SCIAMA
High Performance Compute Cluster
Scheduled Maintenance and Outages
May
We have been experiencing hardware issues with both head nodes on SCIAMA which has caused a couple of short outages. I have been working on stabalising the two head nodes to reduce the impact. The new head nodes are in the process of being built and configured with a new OS - AlmaLinux 8.
March/April
SCIAMA will need to be upgraded to a new operating system, currently running CentOS 7.9 which will be out of support next year. We have new servers to install which provides us an opportunity to rebuild SCIAMA with a newer OS. In order to install the new hardware we need to decomission older compute nodes and remove them from the racks in the data centre, this means the number of compute nodes and therefor cores that are availble in the sciama2.q and sciama3.q will be reduced. This work will begin later this month.
24th January
We have a critical hardware failure on SCIAMA which requires urgent replacement. This requires us to stop lustre. This is a reschedule of last weeks attempt. During the outage you will not be able to read/write any data to /mnt/lustre.
January/February
IS are upgrading the Cisco network switches that SCIAMA uses to connect to the outside world. This upgrade will temporarily disrupt connection to SCIAMA's login nodes and Jupyterhub server for a few minutes. Completed W/C 21st February.
5th September
We have a critical hardware failure on SCIAMA which requires urgent replacement. This requires us to stop lustre and take the users' home directories offline. We have scheduled this for Monday 5th September. During the outage you will not be able to log on to SCIAMA or read/write any data to /mnt/lustre so we suggest you hold off running any further jobs until afterwards.
25th July
SCIAMA is currently experiencing outages. Thank you for your patience while we are working to restore the system.
20th June - 25th June
We will be scheduling regular maintenance windows for SCIAMA to carry out any updates to the OS or applications, the first one is scheduled for 20th June for a week. During this period SCIAMA will be unavailable and any jobs submitted to SLURM that have not completed will be cancelled!

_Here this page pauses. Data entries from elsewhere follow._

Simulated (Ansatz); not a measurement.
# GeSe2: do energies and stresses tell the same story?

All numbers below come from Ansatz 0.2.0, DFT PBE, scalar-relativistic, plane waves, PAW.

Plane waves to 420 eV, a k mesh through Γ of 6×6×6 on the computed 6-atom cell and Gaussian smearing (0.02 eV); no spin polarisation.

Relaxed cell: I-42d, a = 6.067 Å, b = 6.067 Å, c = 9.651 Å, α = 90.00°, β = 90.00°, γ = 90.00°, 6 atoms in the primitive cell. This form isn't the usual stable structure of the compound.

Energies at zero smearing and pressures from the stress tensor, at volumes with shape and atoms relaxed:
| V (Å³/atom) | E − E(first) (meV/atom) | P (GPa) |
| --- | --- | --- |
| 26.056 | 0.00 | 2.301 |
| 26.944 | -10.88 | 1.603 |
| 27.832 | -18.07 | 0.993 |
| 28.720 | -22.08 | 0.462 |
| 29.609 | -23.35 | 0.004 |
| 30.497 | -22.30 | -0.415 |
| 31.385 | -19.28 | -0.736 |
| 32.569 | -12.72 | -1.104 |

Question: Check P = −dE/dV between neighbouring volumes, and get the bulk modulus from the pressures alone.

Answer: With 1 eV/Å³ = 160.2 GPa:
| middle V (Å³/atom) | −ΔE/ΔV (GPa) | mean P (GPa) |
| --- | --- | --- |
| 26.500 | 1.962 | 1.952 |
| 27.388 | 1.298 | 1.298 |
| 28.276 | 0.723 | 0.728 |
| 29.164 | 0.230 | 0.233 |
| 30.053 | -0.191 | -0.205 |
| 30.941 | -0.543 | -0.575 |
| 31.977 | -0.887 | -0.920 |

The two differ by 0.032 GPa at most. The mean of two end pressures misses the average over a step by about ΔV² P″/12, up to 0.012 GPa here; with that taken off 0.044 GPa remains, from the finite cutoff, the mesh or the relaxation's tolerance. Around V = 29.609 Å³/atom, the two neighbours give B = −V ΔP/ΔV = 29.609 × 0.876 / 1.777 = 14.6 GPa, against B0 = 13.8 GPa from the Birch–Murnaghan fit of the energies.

Imortant updates to the OS and SLURM will take a place during this maintenance window.
13th April - 15th April
SCIAMA will need to be rebooted to mount the lustre storage, updates to SLURM scheduler and users home directory. SCIAMA will not be available during this period.
24th -25th March 2022
Urgent maintenance is required to one of the SCIAMA racks. Nodes 224-247 will need to be powered down whilst this maintenance takes place.
I have begun the process of draining the nodes, this affects sciama3.q where only 24 nodes will be available, please bear this in mind when submitting your jobs.
If your job is still running on Monday it may get cancelled, apologies for any inconvenience but the work is necessary.